Through the years, the popularity of food trucks exploded from coast to coast, with many trucks serving high-end fast food to taste savvy consumers.
Customers are able to access Twitter and Facebook to track their favorite catering trucks’ daily location as well as specials. Catering companies like Kogi BBQ combined the use of Twitter as a real time marketing and promotional tool and Internet based bulletin to “Tweet” customers with the latest menu items and truck locations.
But Adam Davidson with the New York Times claims the street-vendor market in the city of New York is a failing business model.
Davidson blames the demise of food trucks on New York’s numerous and conflicting regulations mandated by the departments of Health, Sanitation, Transportation and Consumer Affairs.
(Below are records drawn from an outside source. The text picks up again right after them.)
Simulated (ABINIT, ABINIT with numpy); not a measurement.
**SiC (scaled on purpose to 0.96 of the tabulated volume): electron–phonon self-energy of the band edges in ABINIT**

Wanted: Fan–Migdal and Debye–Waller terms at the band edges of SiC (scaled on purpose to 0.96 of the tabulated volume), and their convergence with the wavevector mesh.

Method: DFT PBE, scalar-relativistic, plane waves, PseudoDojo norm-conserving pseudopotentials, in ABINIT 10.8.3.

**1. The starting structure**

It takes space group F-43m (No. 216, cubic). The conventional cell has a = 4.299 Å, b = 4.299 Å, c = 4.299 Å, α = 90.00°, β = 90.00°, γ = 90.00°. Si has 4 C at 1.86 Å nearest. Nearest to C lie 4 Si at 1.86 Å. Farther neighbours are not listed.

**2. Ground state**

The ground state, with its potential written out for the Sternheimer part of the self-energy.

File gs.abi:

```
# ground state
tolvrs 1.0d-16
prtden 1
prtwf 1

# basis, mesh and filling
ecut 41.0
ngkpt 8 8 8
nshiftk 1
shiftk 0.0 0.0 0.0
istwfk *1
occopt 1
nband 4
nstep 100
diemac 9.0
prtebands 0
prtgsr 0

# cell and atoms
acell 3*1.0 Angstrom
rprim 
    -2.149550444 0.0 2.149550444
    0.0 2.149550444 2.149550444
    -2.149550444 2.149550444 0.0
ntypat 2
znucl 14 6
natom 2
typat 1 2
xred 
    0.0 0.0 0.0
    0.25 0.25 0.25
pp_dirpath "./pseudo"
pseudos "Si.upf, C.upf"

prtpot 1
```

According to City Councilman Dan Garodnick, it’s nearly impossible (even if you fill out the right paperwork) to operate a truck without breaking some law. Trucks can’t sell food if they’re parked in a metered space, or if they’re within 200 feet of a school, or within 500 feet of a public market.
And Davidson points out enforcement is highly erratic. Trucks in Chelsea are rarely bothered, but in Midtown South, where there’s a need for more lunch options, the N.Y.P.D. has a dedicated team of vendor-busting cops.
“One month, we get no tickets,” said Thomas DeGeest, the founder of Wafels & Dinges, a popular mobile-food businesses that sells waffles and things. “The next month, we get tickets every day.”
Davidson claims DeGeest had two trucks and five carts when he decided he couldn’t keep investing in a business that was so vulnerable to overzealous cops or city bureaucracy. “Instead, DeGeest reluctantly decided to open a regular old stationary restaurant.”
Davidson concludes that the food-truck business in New York is a classic case of bureaucratic inertia, and says many of the rules governing location were written decades ago. In the ’80s, the city capped the number of carts and trucks at 3,000 (plus 1,000 more from April to October).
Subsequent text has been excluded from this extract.